We have three difference kinds of searches here:

  • The first is contextual, which means that Jane knows the topics she's interested in and wants to throw a list of words at our search, hoping for a ranked match.
  • The second is specific, Kunjan wants to see a specific speaker's talk - that means we need to be sure that we can return a hit on exact part of a first or last name.
  • Finally, Nenne's query is relative, which means she knows a term (the project name) and wants to see results relative to it.

If we're to show these people something meaningful we'll need to come up with a strategy for building our full text index. Thankfully, Postgres has the tools we need.
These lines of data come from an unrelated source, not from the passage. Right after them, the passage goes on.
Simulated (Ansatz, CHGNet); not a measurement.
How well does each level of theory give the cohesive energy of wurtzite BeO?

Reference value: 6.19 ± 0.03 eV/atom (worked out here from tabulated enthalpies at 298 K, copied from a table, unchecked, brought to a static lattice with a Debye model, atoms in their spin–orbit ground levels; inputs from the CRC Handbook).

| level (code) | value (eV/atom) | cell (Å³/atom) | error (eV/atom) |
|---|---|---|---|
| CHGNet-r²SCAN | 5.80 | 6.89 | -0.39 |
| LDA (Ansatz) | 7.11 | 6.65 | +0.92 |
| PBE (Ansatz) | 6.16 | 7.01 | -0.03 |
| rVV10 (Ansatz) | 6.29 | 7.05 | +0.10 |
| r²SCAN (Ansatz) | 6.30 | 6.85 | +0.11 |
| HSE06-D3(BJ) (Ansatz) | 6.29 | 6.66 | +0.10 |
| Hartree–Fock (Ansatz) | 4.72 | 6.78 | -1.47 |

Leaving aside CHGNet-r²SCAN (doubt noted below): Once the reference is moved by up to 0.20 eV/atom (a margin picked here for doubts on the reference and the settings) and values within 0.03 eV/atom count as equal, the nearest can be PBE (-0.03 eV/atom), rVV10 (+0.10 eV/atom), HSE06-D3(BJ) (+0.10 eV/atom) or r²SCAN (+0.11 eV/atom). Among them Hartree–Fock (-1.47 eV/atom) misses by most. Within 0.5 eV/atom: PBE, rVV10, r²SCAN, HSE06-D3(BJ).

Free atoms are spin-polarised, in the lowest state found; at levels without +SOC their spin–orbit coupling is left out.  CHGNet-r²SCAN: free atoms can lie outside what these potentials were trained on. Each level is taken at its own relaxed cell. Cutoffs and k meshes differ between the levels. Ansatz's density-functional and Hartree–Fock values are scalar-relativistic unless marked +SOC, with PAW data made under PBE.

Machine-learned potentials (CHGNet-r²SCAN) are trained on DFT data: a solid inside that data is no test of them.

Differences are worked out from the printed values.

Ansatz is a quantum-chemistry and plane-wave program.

Let's take a quick second to (quickly) understand what goes on behind the scenes as our full text index is being created - it's really helpful when trying to debug things. Then we'll move on and create solutions for each of these problems.

Behind the Scenes

A full text index is actually a data type in Postgres called tsvector. It's a weird name, but what it does is pretty simple:

select to_tsvector('english', 'nothing too tricky here');
     to_tsvector     
---------------------
 'noth':1 'tricki':3
(1 row)

I'm using Postgres's built-in to_tsvector function to tokenize my string of words into lexemes. What's a "lexeme" you ask? Hey, good question!

A lexeme is a unit of lexical meaning that underlies a set of words that are related through inflection. It is a basic abstract unit of meaning, a unit of morphological analysis in linguistics that roughly corresponds to a set of forms taken by a single root word.

Wikipedia

You can apply various stems to a lexeme to create a set of different words. So noth in this case could be stemmed to "nothing" or "nothingness". The integers that you see in the results above are the position within the text body. The first word is "nothing" so we have a 1 and tricky is the third word. This comes in handy later on when we want to know positional information (which we will!).

Finally, you'll notice that too and here have been stripped. These are "stop words" (or noise words) and aren't indexed.

But how does all of this tokenization happen?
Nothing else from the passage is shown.